That delicate horror is unfortunately undermined by our narrator’s acidic ennui, whose rampant animus conforms to the base expectation of normality into uncanniness that drives a lot of horror (it’s just an ordinary shift on an ordinary night oh wait oh nooo it’s not aaaa), but frequently exceeds its remit in ways that detract from the story. Variations of “shit” besmirch most of our narrator’s comments, almost a default reaction to any stimulus: “What a huge fucking creep I hate working here, but maybe if shit is weird tonight a little bit of spying might come in handy. Who knows, weirder shit has happened here.” In particular, the narrator’s spite for their colleague Gus is so incessant that the character becomes angry about an issue from every possible angle, despite their contradictions. When Gus complains about the narrator’s penchant for being late, which is understandable, who wants to be stuck at the desk waiting to be relieved when they could go home to their family, the narrator swipes it aside: “I truly don’t understand how some people assume being in the building but not at the desk the instant a shift starts counts as being late but whatever.” But this annoyance at Gus’ annoyance then switchbacks: “Fuck me for not being here the instant my shift starts but can’t ask this man to stay a second past when his shift ends.” If you’ve ever known someone who is just default annoyed, this inconsistency rings true: the stimulus is entirely arbitrary, the annoyance is built in. Indeed we find ourselves annoyed, especially since this trait doesn’t cohere or nuance the more sensitive and subtle elements: it grates with the game.

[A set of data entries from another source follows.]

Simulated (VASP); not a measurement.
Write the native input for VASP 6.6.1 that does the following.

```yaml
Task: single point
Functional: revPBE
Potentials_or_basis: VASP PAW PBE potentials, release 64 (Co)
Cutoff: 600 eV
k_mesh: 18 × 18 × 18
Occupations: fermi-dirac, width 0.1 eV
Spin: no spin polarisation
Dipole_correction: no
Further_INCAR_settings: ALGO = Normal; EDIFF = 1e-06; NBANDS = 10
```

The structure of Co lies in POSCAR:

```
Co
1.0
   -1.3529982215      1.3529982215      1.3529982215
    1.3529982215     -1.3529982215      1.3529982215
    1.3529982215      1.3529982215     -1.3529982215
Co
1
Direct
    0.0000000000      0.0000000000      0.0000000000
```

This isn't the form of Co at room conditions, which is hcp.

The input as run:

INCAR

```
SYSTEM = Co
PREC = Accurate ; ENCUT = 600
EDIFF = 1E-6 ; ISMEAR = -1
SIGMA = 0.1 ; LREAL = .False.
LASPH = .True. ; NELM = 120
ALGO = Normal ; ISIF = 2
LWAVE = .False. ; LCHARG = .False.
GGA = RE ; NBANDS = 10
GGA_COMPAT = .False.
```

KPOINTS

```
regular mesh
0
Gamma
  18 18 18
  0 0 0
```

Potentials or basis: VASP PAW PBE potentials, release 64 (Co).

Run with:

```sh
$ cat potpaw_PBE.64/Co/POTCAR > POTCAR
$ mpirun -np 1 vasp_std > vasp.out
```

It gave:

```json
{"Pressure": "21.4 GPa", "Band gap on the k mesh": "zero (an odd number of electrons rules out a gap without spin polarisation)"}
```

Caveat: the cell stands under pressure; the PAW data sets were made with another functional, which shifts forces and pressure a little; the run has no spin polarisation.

I much prefer the muted “ambivalently bored” tedium that the game sulks into when exhausted of ire, which gives a more congenial normality that better interplays with the horror. The viscous drainage of hours passing on the night shift fits well with the humbug doldrums stretched out with Knausgaardian detail: “Mixing it quickly I pop a spoonful in my mouth and instantly burn the roof of my mouth. Holding the soup in my mouth, not ready to swallow, I open my lips and try to vent the heat out of my mouth until it's a safer temperature to eat.” The way each action just balloons out of its importance does a great job of showing time passing quietly, too quietly, not quickly enough. You can almost hear the lights buzzing and flickering.
With the semirandom fluctuation of multiple unrelated plots, there’s enough going oozing around in here to reward multiple playthroughs. The game runs on a real time basis which is kind of wonky, for instance there’s a bug where once you trigger the LeAnn ending, all other playthroughs in the same session trigger the LeAnn ending as soon as the shift starts. But as you tap tap your fingers while things go bump bump in the night, you’ll feel that liminal apotheosis, a loneliness which isn’t alone.